HYDERABAD, June 5: People’s Party Parlimentarians leader Sardar Assef Ahmed Ali has described Gen Pervez Musharraf as a desperate man who he said is quite capable of taking extra-constitutional steps to perpetuate himself in power and may ask the superior court judges to take a new oath under the PCO before the Supreme Court adjudicates on petitions against government actions.

Mr Assef told a news conference at the press club on Tuesday that Gen Musharraf had got bogged down in a quagmire.

He slammed government ban on some private TV channels and said that Gen Musharraf, not Pemra, had imposed the ban after the media exposed him and his ministers during May 12 killings in Karachi. The blood of 44 innocent people was shed under the patronage of the state, he charged.

Gen Musharraf had himself boasted about show of power in Karachi and had publicly stated that PML and MQM were his allies. People were asking whether Gen Musharraf was the chief of a political party or Pakistan army, he said.

Mr Assef said that Gen Musharraf had even refused to order a judicial inquiry into the May 12 killings and recalled that the government had also pulled the rug over inquiry into the Kargil fiasco which claimed the lives of 3,500 jawans while India held an inquiry into the Kargil issue and rolled many heads. The government had also avoided conducting an inquiry into the murder of Nawab Akbar Bugti, he said.

He said that judging from the rousing receptions the CJP was receiving in different cities of the country, it was evident that the judiciary would at last achieve its independence. For the first time in the history of Punjab millions of people lined up along the roads on May 5 when the CJP visited Lahore and the judge was made to cover 300kms in 24 hours.

The former foreign minister said that the areas which the CJP had visited so far were the heartlands of army. The people who turned up to welcome the judge were not hired heads like those who attended public meeting in Islamabad in return for Rs350 each, he said.

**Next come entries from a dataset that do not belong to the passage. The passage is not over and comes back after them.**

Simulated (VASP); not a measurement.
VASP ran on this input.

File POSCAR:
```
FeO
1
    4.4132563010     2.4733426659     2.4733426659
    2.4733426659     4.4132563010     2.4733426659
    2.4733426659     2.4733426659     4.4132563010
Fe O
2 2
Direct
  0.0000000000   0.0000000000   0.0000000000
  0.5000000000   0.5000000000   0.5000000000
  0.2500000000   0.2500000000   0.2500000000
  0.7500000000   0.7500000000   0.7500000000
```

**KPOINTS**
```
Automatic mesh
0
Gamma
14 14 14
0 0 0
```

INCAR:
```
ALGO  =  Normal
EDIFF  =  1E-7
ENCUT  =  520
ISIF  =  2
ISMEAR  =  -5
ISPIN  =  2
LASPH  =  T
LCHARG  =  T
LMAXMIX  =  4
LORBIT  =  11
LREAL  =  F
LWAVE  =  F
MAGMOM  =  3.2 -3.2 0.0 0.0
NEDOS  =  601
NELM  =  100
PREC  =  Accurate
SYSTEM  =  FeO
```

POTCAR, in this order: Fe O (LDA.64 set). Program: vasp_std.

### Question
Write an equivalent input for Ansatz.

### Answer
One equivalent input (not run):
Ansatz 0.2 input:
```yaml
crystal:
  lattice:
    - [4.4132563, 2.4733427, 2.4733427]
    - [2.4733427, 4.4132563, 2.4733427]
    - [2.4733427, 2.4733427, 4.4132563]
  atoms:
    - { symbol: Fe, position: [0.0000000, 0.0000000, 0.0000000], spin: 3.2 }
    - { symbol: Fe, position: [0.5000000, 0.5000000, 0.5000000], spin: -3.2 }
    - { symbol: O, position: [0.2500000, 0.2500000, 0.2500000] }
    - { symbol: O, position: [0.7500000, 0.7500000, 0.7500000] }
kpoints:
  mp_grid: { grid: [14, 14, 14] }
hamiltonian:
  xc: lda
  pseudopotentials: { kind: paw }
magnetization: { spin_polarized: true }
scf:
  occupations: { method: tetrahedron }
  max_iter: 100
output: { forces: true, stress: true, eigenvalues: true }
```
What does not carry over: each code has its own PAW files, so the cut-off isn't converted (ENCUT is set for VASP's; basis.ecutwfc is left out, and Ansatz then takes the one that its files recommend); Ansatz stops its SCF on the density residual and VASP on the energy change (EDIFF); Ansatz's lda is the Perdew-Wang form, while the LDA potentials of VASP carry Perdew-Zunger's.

He said that the CJP had become a symbol of people’s emancipation, their rights especially fundamental human rights and the freedom of press. The general had failed to realise that a mental revolution had taken place among people, which he termed ‘‘Chambeli Revolution’’ (peaceful).

Neither MQM nor Washington or London could stem the advance of this peaceful democratic revolution, he said and ridiculed Gen Musharraf’s assertion that it was he who had granted freedom to the press.

He said that the government had already resorted to repressive measures against the movement with many activists of PPP arrested in different districts of the Punjab.